“Stalking victims being failed, say watchdogs” (BBC on 5th July 2017)
“Bijan Ebrahimi: Police ‘failed’ murdered man for years.” (BBC on 5th July 2017)
There is a familiar theme here in these 2 reports that came out last week. One report was published by the Independent Police Complaints Commission, the other by HMIC (Her Majesty’s Inspectorate of Constabulary). Both contain worrying conclusions of how victims are not being listened to and not properly protected.
This was also a message that came out of the tragic death of Fiona Pilkington and her daughter Francecca. The Independent Police Complaints Commission concluded “that the police’s error in not identifying Fiona Pilkington and her children as a vulnerable family “lay at the core” of their failure to provide a cohesive and effective approach. Incidents were too often dealt with by police officers in isolation and with an unstructured approach.”
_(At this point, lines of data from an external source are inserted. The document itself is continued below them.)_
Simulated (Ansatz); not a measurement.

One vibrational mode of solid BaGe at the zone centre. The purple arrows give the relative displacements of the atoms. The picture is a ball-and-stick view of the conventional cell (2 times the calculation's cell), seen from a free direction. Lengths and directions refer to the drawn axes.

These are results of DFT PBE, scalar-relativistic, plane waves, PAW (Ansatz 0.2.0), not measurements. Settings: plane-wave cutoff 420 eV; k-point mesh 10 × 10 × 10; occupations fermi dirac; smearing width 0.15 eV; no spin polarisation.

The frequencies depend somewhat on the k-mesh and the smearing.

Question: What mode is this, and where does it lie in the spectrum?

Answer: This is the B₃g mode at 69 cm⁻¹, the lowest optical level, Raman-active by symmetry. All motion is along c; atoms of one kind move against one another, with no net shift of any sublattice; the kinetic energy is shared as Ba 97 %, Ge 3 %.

Victims being failed. It is what we are hearing from the Grenfell Tower residents. Last week we heard it about victims of stalkers – that many victims are being failed with poorly run investigations and insufficient protection given to victims. We also see how badly one vulnerable victim was treated in Bristol, with such a lack of support that he ultimately ended up losing his life as he sought to get evidence and find someone who would believe him and act to stop the anti-social behaviour he was suffering.
How many more Bijan Ebrahimis and Fiona Pilkingtons do we need to have before change is made? What would that change look like?
The Anti-Social Behaviour, Crime and Policing Act 2014 was designed to put victims first. However, in practice, much of that seems to be just in word rather than deed. Our biggest concern is that whatever powers are put in place in theory and through legislation to protect victims or give them a louder voice, in practice individual victims can still be ignored, or as in the case of Bijan Ebrahimi told to ‘Shut up’!
A victim or group of victims who are being ignored now have the ability to insist on a case review through the Community Trigger process. Yet we know of a victim of stalking who felt she was being failed by the authorities and when she activated the Community Trigger was simply told a review had happened and ‘that all processes had been followed’. However, she is still suffering and not receiving any support or protection.
The Appeal process for the Community Trigger often goes to the same agency that managed it in the first place. This is a problem but there should also be no need for genuine victims to have to jump through so many hoops. In some areas of England and Wales, the Police and Crime Commissioner’s office is involved in managing Appeals. When the Government’s White Paper: Putting Victims First was written, PCCs were specifically mentioned as people to whom victims could go for help.
In practice, and in our experience, the reality is far different. Police and Crime Commissioners have no mandate to act in the area of anti-social behaviour so many do not. Even when we have asked a PCC office about an individual, we are only told that they have called the local police and been assured that all necessary support has been offered. Everything is taken at face value and no checks are done.
Without checks, how will we know who is being failed? Only when the failure has been severe and the investigation done. This is a serious problem in the whole system – not just in anti-social behaviour but across many spheres of public life. When members of the public cry out for help, what confidence can they have that their small voice will be heard when up again big organisations like the Council and the Police? The solution cannot be more red tape and requiring more of already cash-strapped public services, yet there needs to be some better way of empowering victims in an effective way.
If someone in a situation like that of Bijan Ebrahimi approached us today, we would recommend they activate the Community Trigger which has been set up for victims who feel like they are being ignored by local agencies. However, it is worth mentioning that in Bijan Ebrahimi’s case, the Community Trigger probably would not have yielded results unless there was an independent member of the panel.
If he was known to the main agencies, including the police and the Council, it is easy to see how they might skew a case review right from the outset by saying that the victim is a persistent complainant. We believe the Community Trigger (also known as ASB Case Review) would have so much more potential power if it was chaired by someone independent from the whole case, trained to critically challenge the evidence and any bias. To have that independent perspective could have shed crucial light onto the situation and made a real difference.